Cox v. Dell et al
ORDER denying 49 Motion for Sanctions Signed by Chief Judge David C Norton on 08/3/2011.(jsch, )
IN THE UNITED STATES DISTRICT COURT
FOR THE DISTRICT OF SOUTH CAROLINA
ROBERT MCDANIEL COX,
LANCE CORPORAL RONALD DEAL OF )
THE SOUTH CAROLINA HIGHWAY
PATROL, OFFICER (UNNAMED 2ND
HIGHWAY PATROL OFFICER WHO
ARRIVED AFTER PLAINTIFF WAS
ARRESTED BY LANCE CORPORAL
Civil No. 2:09-CV-2715-DCN-BM
ORDER AND OPINION
This matter is before the court on defendants’ motion for Rule 11 sanctions.

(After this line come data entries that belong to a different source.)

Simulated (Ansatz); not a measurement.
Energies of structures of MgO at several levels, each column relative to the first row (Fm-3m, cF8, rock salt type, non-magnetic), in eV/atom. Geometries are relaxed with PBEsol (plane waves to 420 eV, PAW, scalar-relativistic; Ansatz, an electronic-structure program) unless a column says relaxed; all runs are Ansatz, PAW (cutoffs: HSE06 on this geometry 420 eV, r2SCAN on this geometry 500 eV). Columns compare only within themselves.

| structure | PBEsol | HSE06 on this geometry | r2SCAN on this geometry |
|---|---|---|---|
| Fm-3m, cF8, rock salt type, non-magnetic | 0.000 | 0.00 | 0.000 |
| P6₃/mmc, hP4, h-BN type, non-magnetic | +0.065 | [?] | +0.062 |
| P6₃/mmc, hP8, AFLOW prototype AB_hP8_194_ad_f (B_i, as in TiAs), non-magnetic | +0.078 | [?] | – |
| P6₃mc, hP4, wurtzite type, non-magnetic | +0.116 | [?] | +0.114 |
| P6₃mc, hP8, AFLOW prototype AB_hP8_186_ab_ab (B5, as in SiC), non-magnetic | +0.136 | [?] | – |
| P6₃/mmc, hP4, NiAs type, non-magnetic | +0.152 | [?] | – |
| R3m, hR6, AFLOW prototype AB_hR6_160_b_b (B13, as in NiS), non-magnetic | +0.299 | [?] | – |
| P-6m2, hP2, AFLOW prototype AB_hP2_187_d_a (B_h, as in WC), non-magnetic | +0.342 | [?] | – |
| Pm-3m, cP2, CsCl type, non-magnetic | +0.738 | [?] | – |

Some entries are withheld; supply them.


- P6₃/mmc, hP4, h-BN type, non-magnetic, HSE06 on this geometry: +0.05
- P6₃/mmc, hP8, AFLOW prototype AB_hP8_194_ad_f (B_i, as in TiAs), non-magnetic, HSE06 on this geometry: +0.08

Plaintiff filed a twenty-seven page pro se complaint alleging fifty-four causes of
action against defendants, two South Carolina Highway Patrol Officers. Plaintiff’s
original complaint involved a traffic stop that took place on August 26, 2009, in
Summerville, South Carolina. Plaintiff’s complaint demonstrated that plaintiff was
belligerent, refused to produce his license, registration, and proof of insurance, and
eventually, locked himself in his car. Plaintiff finally complied with defendant Officer
Ronald Deal’s requests after another officer arrived on the scene. Plaintiff was not
arrested, but was issued a citation and warned not to repeat his behavior.
Plaintiff’s complaint alleges a plethora of causes of action, a portion of which can
only be deciphered as an attempt to state a claim under 42 U.S.C. § 1983. His other
claims appear to include nearly every claim one could find in a torts textbook and are
repeated to include conspiracy on the part of the other officer to commit each cause of
action. Plaintiff also filed an amended complaint, which is substantially the same as the
Magistrate Judge Bristow Marchant issued a scheduling order on January 12,
2010. In his response to the scheduling order, plaintiff filed a “Notice to Court,”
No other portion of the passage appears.